These scientists are not just after pretty pictures. They are developing new materials and working to improve the efficiency of the chemical transformations that will someday provide renewable energy for our homes and businesses. The stakes are high for these scientists. When you are trying to see the placement of each individual atom in a new material created in the laboratory, vibrations, temperature fluctuations, and stray electromagnetic rays are the enemy.
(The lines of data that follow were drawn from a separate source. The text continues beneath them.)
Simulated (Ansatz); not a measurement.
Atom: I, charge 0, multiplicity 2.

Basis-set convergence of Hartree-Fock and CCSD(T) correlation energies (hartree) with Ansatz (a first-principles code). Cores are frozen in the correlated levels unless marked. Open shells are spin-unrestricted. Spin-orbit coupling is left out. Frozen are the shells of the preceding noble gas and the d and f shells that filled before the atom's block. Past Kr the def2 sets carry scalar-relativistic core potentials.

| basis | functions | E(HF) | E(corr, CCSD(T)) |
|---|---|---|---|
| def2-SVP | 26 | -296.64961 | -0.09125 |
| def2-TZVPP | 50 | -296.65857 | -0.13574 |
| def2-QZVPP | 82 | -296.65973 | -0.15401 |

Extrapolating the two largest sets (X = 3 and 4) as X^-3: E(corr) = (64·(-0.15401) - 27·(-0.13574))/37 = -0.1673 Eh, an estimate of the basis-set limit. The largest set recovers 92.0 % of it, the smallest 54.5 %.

Sometimes a single atom is better than many
In recent years, scientists have discovered that certain arrangements of individual atoms supported on a surface, like a cherry on a cupcake, make them special. These distinctive materials confer useful properties. For instance, some single atom catalysts show promise for promoting conversion of biomass and waste carbon at room temperature and at significantly lower costs not possible today. These single atom catalysts are the subject of intense research to figure out how to make them operate on a large scale over a long period of time. And those investigations require studying them, taking atomic-scale "pictures" of them, and correlating their structure to their activity.
"We are searching for metal-oxide supports with a high density of sites that interact strongly with catalytically active metal atoms," said Zdenek Dohnálek, a PNNL chemist who studies the detailed structure and function of catalysts. "These kind of catalysts are highly sought after for converting biomass into fuels and commodity chemicals. We are looking at how they evolve, move, and transform on surfaces as a function of temperature and time."
Answering these basic scientific questions has only become possible within the last few years. It has required the convergence of precision imaging, new sampling and processing techniques like those that led to Kovarik's recently feted microscopy inventions, and the emergence of mathematical methods that can effectively explain what the experimentalists are seeing.
It's these pieces-precisely designed materials, precise imaging and analysis, and precision math to explain it-that ties together the threads of research that will be conducted at the Energy Sciences Center.
From finding new ways to transform plastic waste into useful products to examining structures at the nanoscale, the research done in this facility will rely on crystal-clear images created in the high-performance instrumentation lab.
Making space for quiet work
The approximately 3,000-square-foot space is one of a handful in the world that will be equipped with Themis Z and Spectra Thermo-Fisher 30-300 kV transmission electron microscopes. Each will perch on a specially constructed 9-foot by 9-foot vibration-dampening table within an 18-foot by 22-foot isolated space. The temperature and humidity inside each is constant and controlled to within 0.1 degree Celsius.
"These instruments can acquire atomic-level images at a fraction of the accelerating voltage compared with older models," said Kovarik. "This is important because the electrons that sample the image can be very damaging and even destroy some samples. When we combine the lower energy required with sampling techniques that allow us to expose less of the sample to electrons, we expand the kinds of materials that we can image successfully."
Precision imaging for materials that enable quantum computing
Research teams around the globe are exploring how new materials can be used to transmit information through quantum computing. PNNL postdoctoral scientist Prescott Evans is working with Dohnálek to answer some of the most pressing and urgent questions about the quantum properties of materials. How do they form? How long will they work? What causes them to break down and fail?
The electronic properties of exotic metals such as palladium on 2-dimensional quantum materials such as tungsten telluride are being intensely studied in quantum computing applications, but surprisingly little is known about how their interactions affect the quantum information as it is propagated across the surface of these materials. The PNNL research team is using a precision scanning tunneling microscope to explore how the metal's surface, its shape, and any material irregularities or defects affect properties like the ability to function as a topological insulator.
"We are looking at how atoms assemble and how that affects their function," said Evans. "Very little is known."
This work, too, relies on the combination of precisely designed materials, precise imaging and analysis, and precision math to explain it.
"Being able to see how the atoms deposit on the surface and how they change over time will provide new insights into quantum properties," said Dohnálek.
Seeing what no one has seen before. It's discovery science to fuel the nation's energy needs into the 21st century.